McElwee received a grant to make a documentary about the effects of Gen. William Tecumseh Sherman's march through the South during the Civil War, but he got dumped just before filming. He shifted focus on the film, instead telling a personal story about the women in McElwee's life.

The documentary was selected for preservation in the Library of Congress' National Film Registry for being "culturally significant."

Carr first saw the doc on PBS in the 1980s while living in Brooklyn, and it stuck with him. When he was shooting his latest comedy, Happy Madison/Columbia's Kevin James-starrer "Paul Blart: Mall Cop," Taragon informed him that McElwee was now a professor teaching film at nearby Harvard. Carr called him and invited him to the set.

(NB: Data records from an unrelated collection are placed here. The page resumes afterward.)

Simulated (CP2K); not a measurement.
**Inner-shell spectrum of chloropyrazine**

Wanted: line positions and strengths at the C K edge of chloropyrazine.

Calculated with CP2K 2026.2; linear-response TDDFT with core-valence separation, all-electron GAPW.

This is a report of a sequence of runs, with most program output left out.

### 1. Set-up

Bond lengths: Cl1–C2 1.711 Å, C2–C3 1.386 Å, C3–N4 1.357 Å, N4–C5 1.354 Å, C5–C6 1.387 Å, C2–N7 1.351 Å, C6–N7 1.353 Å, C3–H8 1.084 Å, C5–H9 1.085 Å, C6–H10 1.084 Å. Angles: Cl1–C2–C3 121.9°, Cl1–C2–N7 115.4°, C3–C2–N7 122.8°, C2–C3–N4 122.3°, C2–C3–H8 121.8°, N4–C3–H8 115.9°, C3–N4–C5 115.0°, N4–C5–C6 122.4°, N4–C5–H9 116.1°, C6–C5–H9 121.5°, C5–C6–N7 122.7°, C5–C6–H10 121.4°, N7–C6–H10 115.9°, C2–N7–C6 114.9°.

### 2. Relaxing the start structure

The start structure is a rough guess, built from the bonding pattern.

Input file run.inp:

"It took four or five meetings for me to convince him that I wasn't some fast-talking Hollywood guy and to let me get the feature film rights," Carr said.

Carr and Taragon intend to turn "March" into a smaller, quirky comedy, keeping the original's tone but producing something that will feel akin to "Sideways" or "Little Miss Sunshine."

The project is out to writers.

"For me, this is an opportunity to explore the other nature that I have in terms of filmmaking," Carr said. "I love making big studio movies and doing broad comedy where people get hit in the crotch, but this is another side of me. It's more cerebral and introspective."

Bizarro!

Spinal
11-01-2008, 04:23 AM
My brain is too feeble to make sense of this.

Kurosawa Fan
11-01-2008, 02:58 PM
In the spirit of Sideways and Little Miss Sunshine? Where do I sign up!!

Raiders
11-01-2008, 03:08 PM
He so wants to express that other side of his interests that he has gotten the rights to remake a documentary. That's true self-expression right there.

Kurosawa Fan
11-01-2008, 08:23 PM
Here's the trailer (http://www.apple.com/trailers/sony_pictures/paulblartmallcop/) for Paul Blart: Mall Cop.

I don't know. I think he's ready.

Fezzik
11-01-2008, 10:02 PM
He so wants to express that other side of his interests that he has gotten the rights to remake a documentary. That's true self-expression right there.

That's the first thought that came to mind. He's remaking a documentary? WTF? As a fictional piece? Someone please stop this madness before it consumes us all.

Kurious Jorge v3.1
11-02-2008, 03:37 PM
In the spirit of Sideways and Little Miss Sunshine? Where do I sign up!!

My bet is it'll end up like Sweet Home Alabama.

Grouchy
11-02-2008, 08:05 PM
Well, Herzog remade his own documentary as a fiction film.

Still, I know.

Boner M
11-02-2008, 10:53 PM
I hope they downplay all that boring neurotic relationship stuff and focus on the lead's funny voice. LOL, quirky!